Me and my siblings -- who's on top?

And me?  Number four.  Bottom of the barrel.

This is my opinion.  I’m sure that all of my siblings have a different view — and okay, I’ll concede that I’m often my Dad’s favorite, but that’s just because I was the most difficult for him to understand during my turbulent adolescent years (and, come to think of it, the turbulent early adult years after college.  I probably confuse him today, also.).

Because you can’t help it.  As a parent you might be drawn toward the child who is not having the tantrum.  Or your heart might break for the one who has the most difficult time.  You could give the most hugs to the one who is quiet, alone, seemingly unnoticed.  Or you might be most fond of the one who can get himself dressed and out the door with no help, leaving you one less thing to worry about at six o’clock in the morning.

It changes day to day, hour to hour, minute to minute.

We love our children fiercely, unconditionally, and will fight to the death to defend each and every one.  But we don’t always like them.  It’s a secret few parents talk about.

Sometimes Cooper is very whiny and has crying fits over the slightest injury, emotional or physical.  I hate to see him hurt — real or imagined — but after the 97th breakdown in an hour, my sympathy has worn thin.  I want to tell him to get over it, but I can’t because he is only five and five year olds cry a lot.  And why not?  Things hurt.  So I bite my tongue, rub his back, and long for the time in the future when he can bump his shin and shake it off.  Then again, I know that in the future I’ll long for the ago-time, now, when he let me rub his back and comfort him.

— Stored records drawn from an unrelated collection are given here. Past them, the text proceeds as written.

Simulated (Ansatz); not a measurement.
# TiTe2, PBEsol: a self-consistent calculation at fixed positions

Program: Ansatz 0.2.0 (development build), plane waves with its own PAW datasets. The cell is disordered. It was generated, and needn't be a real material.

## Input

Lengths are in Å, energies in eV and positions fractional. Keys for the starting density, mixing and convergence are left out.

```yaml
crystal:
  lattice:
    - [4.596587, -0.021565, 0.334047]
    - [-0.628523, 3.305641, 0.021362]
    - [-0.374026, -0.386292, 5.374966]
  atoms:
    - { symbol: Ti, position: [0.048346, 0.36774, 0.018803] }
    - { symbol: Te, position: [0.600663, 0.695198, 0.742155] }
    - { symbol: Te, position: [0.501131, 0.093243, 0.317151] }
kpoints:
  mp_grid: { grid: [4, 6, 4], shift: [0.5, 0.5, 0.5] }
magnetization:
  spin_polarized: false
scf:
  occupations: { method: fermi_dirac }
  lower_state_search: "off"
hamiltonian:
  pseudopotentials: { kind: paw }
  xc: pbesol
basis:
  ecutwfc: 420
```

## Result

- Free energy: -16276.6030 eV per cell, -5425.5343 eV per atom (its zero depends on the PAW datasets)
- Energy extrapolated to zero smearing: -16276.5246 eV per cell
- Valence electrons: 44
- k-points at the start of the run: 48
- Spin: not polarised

Sometimes Ellie falls down too much and I get irritated.  Sometimes Joanna is too clingy when I’m trying to work on the computer or cook dinner.   Sometimes Mitzi acts too grownup and bosses everyone around, including me, and I really lose my patience.

We love the child, hate the behavior.  And that’s why favorites will rise, like bubbles through a thick gravy.  Easy is easy, and we like easy.  We parents have a lot to think about — anything that eases our minds, well, gimme more of that.  Joanna’s hug that smooth a rough moment, Cooper’s hand out to Ellie when she’s fallen, Mitzi’s fingers fastening buttons and zippers for the little ones, Ellie’s unsolicited compliments.  These moments ease our days, and the child behind the serenity is our favorite.  For that moment.

Hour to hour, minute to minute.  l don’t know who my favorite is today.  So far, I like all four children all as much as I love them, which is boundless and great.  Of course, three of them are at school and number four is in the other room, catching up on the Wiggles, leaving me to blog in peace.

Ask me again when they all get home and are hungry.


4 thoughts on “Playing Favorites

  1. A Parent can Never have Too Many Favorites!

    Children are like flowers–some are smelly, some are pretty, some are tall, some are short, some grow wild, some grow in hot houses, some can be trianed to grow a certain way, others grow the way they want.They Different but the same.

    Who is a favorite – someone who is specially loved, trusted, or provided with favors by a Parent or friend.